"There is a special place in hell for women who don't help each other," said Madeleine Albright during a recent TED talk.
We need to change our vision of what it means to help from something the rich, usually men, do for the poor to something more fluid, more active, and with more room for women and girls of every class and country to take charge of compassion and together we can create a global women's network for change. In our LitWorld Girls Clubs in Harlem, girls meet every week. By connecting to our LitWorld Clubs worldwide, they are each and every one emerging from isolation through words and stories so as to convey to each other a high level of care and intense understanding, across thousands of miles. The women who attend our LitWorld literacy workshops in Liberia come despite walking hours to get there, driven by a powerful desire to impart true education to the younger girls in their communities. "I hated my thumb," one of the participants told me. "It was the only way I knew to write my name, and I was ashamed. I come here to give the young women of my country more than their thumb to say who they are." Women can and must come together for women, if not in actuality then even in spirit. It is this spirit that will finally, ultimately save us all.

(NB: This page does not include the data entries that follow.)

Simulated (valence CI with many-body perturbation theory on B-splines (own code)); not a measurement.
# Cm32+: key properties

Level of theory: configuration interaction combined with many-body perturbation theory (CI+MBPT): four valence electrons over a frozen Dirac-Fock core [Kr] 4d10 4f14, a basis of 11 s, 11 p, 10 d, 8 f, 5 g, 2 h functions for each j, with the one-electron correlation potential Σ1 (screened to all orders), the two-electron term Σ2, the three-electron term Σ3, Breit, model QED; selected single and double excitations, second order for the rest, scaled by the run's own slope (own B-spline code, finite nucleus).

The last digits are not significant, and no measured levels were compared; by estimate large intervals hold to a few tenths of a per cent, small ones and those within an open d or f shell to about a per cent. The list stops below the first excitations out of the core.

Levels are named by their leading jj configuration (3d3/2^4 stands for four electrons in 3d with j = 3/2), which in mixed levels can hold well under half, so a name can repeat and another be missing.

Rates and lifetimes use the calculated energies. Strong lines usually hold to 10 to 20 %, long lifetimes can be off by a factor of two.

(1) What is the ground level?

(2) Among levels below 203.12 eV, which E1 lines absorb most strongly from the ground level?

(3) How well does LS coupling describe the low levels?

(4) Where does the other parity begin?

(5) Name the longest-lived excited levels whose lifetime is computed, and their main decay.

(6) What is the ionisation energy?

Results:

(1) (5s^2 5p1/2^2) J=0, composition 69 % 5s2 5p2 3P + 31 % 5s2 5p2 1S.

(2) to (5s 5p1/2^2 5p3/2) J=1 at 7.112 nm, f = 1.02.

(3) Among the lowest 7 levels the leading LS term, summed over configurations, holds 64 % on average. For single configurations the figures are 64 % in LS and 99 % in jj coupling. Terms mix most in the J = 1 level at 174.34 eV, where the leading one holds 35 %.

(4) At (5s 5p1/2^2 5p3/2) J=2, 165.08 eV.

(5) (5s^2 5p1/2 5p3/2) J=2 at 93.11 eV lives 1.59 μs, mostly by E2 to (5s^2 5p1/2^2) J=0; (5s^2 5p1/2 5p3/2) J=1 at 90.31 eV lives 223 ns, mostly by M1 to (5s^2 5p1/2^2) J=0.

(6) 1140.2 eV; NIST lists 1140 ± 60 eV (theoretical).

We as women, no matter where we live, have an understanding of one another's universal experience, the experience of being a woman. It is uncommonly powerful. I hope that this unique form of solidarity becomes the new defining global narrative for women, for the new women's movement must be global.
"Women's issues are the hardest issues because they often have to do with life and death," Madeline Albright says.
In the last ten years, hundreds of thousands of women have been raped in the Democratic Republic of Congo alone. In an interview on CBS News, Anneka Van Woudenberg, the senior Congo researcher at Human Rights Watch, said: "Rape is now on a daily basis -- rape is the norm... it is a way to ensure that communities accept the power and authority of that particular armed group. This is about showing terror. This is about using it as a weapon of war."
Of sexual violence, Secretary of State Hillary Clinton has said: "It is truly one of mankind's greatest atrocities."
Rape and sexual violence are used not just as weapons of war around the world but as forms of coercion and a way to instill fear and used as bribes for female students in classrooms, a way to severely marginalize and control women, even in non- conflict areas. We must fiercely advocate to governments to take strong, urgent and immediate action to stop these practices.
Two-thirds of the world's illiterate people are women. All across the world, girls are prevented from attending school, not provided the opportunity to go on to secondary school and deprived of safe space while at school by abuse by male teachers and lack of sanitary supplies which would make them comfortable during the time of menstruation. With mobile technology, it would be possible for us to communicate learning and literacy to one another without the bricks and mortar of a classroom. No longer will a girl have to walk a lonely path to school, her heart pounding, worrying that the man by the side of the road will leap out to violate her, as is now so often the case. Let us not assume the school building is a haven of safety. The 21st century affords us innovations that will protect the physical and emotional lives of young women. Let us advocate for access to technology for all girls in every socioeconomic group worldwide. Technology can be lifesaving.
But so too can be the profound magic of access to literature. Diana, one of the girls in our LitWorld Girls Club in Kibera, Kenya recently read Charlotte's Web for the first time. "You know what I love about this book?" she told me, "I love that Fern stands up to her father. She wants to save Wilbur and so she reaches up and stops him, even though he's holding that ax. She's not afraid. I've never seen a girl stand up to a man like that before." All girls deserve the right to read, to gain access to books that can change their lives.
According to the World Health Organization, "every minute, at least one woman dies from complications related to pregnancy or childbirth." There is no reason for women to die in childbirth. Access to family planning education, care during pregnancy and after birth and adequate health facilities for high risk pregnant women around the world would eliminate death. Girls who know how to read can access resources to learn how best to care for themselves; words are lifesaving and powerful tools for self protection and self awareness.
Literacy is the human rights issue of our time. Let us advocate for each other to seek the power of words to change worlds.
My daughter Charlotte, age sixteen, participated in a solitary overnight camping trip. She was on a cliff surrounded by pine trees, with a view of the wide gray ocean. She'd wanted to write poetry, but the only thing she felt compelled at that pivotal moment to write in her notebook was: "I am ALIVE I am ALIVE I am ALIVE". She felt the power of herself, out there alone among the trees.
Let us together advocate for girls everywhere so they gain the tools they need to forge the highest cliffs, stand tall with courage, make choices about their bodies, minds and spirits. So that they will live safely, to grow freely. Let us all raise our voices together, for girls and women everywhere:
We are ALIVE. We are ALIVE. We are ALIVE.